One thing to note is that “small” doesn’t necessarily mean small in terms of lines of code. Small here is also relative. Also, small commits can benefit you in many different places, but to stand the test of time they must end up in your main branch.

Git features during development

Git only takes full responsibility for your data when you commit

Commit Often, Perfect Later, Publish Once: Git Best Practices

You can’t take advantage of any of the features that git has to offer unless you make commits. So commit early, and commit often, even if you later squash your changes either to submit them to a single commit based review system such as Gerrit or aim to squash them when merging a pull request.

Some IDEs do retain a history of individual file changes that can help you in some regards here, such as Local History which is part of IntelliJ. But git of course offers similar functionality IF you make commits.

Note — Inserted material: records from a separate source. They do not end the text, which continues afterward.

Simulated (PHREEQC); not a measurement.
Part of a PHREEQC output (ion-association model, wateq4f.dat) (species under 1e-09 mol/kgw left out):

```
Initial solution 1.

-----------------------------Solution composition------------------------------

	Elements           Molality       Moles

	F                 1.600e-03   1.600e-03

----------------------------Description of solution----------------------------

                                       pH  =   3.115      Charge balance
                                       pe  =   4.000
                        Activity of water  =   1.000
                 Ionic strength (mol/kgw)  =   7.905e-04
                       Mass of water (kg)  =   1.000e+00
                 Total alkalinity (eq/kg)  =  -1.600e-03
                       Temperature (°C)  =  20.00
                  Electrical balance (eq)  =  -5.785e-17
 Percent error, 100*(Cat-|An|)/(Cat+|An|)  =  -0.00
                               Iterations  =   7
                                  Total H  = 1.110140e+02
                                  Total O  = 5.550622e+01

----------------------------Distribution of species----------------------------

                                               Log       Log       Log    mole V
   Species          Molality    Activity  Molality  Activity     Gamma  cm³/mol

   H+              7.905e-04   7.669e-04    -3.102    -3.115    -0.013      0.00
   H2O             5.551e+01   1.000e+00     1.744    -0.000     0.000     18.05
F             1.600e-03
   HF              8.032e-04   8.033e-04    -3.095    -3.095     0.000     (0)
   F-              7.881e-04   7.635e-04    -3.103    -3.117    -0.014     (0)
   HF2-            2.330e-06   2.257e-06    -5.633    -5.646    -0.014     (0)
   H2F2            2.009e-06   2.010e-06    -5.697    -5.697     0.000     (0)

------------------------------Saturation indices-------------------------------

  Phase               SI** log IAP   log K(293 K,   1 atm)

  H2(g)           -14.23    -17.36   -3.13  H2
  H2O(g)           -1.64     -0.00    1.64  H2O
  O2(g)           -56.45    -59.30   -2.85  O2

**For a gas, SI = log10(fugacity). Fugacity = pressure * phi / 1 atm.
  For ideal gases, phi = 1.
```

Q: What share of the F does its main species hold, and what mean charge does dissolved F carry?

Git commits will enable you to track named versions of your changes, as well as go back and follow your own thought process. You can even share this thought process (the commits) with others. Multiple commits will also allow you to take advantage of things such as revert and diff for parts of your change.

Take the example below, which includes 8 commits, but ultimately only ends up adding ~120 lines of code. The set of commits is a good example and communication tool showing how I personally tackled the problem that I was looking at, even if the resulting value is the ~120 lines of code.

Separation of concerns

Separation of concerns is primarily discussed as a design principle in software development, where generally speaking code should do one thing, and do it well.

All of the benefits that can be seen with code implementations can also be seen with git commits when those commits are small, targetted and deliberate, atomic if you like, just trying to do a single thing. The points below were based on a separation of concerns post by nalexn on Github.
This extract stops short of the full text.